This document outlines the CS 11 TA office hours logistics and policies. The majority of policies are copied verbatim from Brown University's policy for their introductory computer science course. These policies have two main purposes:
- To facilitate student learning.
- To set expectations on how students and TAs will interact during office hours
If you feel that any policy is unfair to your situation, feel free to contact a member of the course staff.
Logistics
- Check the pinned documents section in Piazza for a note that gives the specific times and locations at which office hours are being held.
- If you are in-person, join the queue by adding yourself to the queue on the whiteboard. Virtual students will sign up on a google form, and the TA will add them to the end of the queue, joining the Zoom when it is their turn.
- If you solve your problem before a TA helps you, or if you have to leave, erase your name from the queue. This will allow TAs to have a good sense of what the status of the queue is.
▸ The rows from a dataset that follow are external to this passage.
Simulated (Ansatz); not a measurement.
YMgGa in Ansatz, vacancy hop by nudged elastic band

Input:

- Office hour shifts are 75 minutes, following the block schedule. This means that no one is technically on-duty during the last 15 minutes of each hour and a half block. Sometimes TAs will stay the extra time, but you should not expect them to do so.
- Office hours are usually very busy right before assignment deadlines with potentially long wait times. Earlier in the week there are often shifts where only a few students are there meaning they can get more individualized help. Be aware of this as you plan your work.
Virtual OH Resources
We recognize that students may be unable to access in-person office hours during the semester.
If a TA is unable to join your Zoom meeting using the link you provided in the Google Form, you will be marked as “Missing” on the spreadsheet and have 15 minutes to “Edit your response” with a valid URL (you are only able to do this from the link on the Google Form's confirmation page; make sure that page isn't closed accidentally). In the meantime, the TA will skip over you and help the next person in the queue. If you edit your Form response with a valid URL before the 15 minutes are up, the next available TA will assist you. Otherwise, you will lose your spot in line and have to add yourself to the queue.
Policies
This section lists the TA Office Hours policies and provides explanations for each one.
- If you hit a bug, you should have put significant effort
into fixing it on your own before seeing a TA. You should be able to
show relevant evidence if a TA asks for it. Examples of evidence
include an implementation plan, pseudocode, debugging print statements
(sent to
cerr
and/orcout
), and widespread commenting. After the first few weeks of the course, TAs will turn away students who cannot provide evidence of attempting to solve their problem on their own. The student will be reminded of the debugging tools they've been taught, after which they should use those tools to try to handle the bug on their own before asking for help again.- Rationale: Debugging is one of the most important skills to
develop in CS 11, and like most skills it cannot be improved
without practice. Many CS 11 students avoid this practice
because it is uncomfortable, and instead rely on the TAs to walk
them through the entire solution to an assignment. This is a major
barrier to learning, and will only make a student's life harder
and more stressful as the semester continues. Although it may be
frustrating at times, devoting the time to debug your own code is
essential to success in CS 11. TAs are available as a resource
only when it is evident that you have truly attempted to solve the
issue.
It is not the TA's job to debug your program; their job is to debug you so that you can debug your own program!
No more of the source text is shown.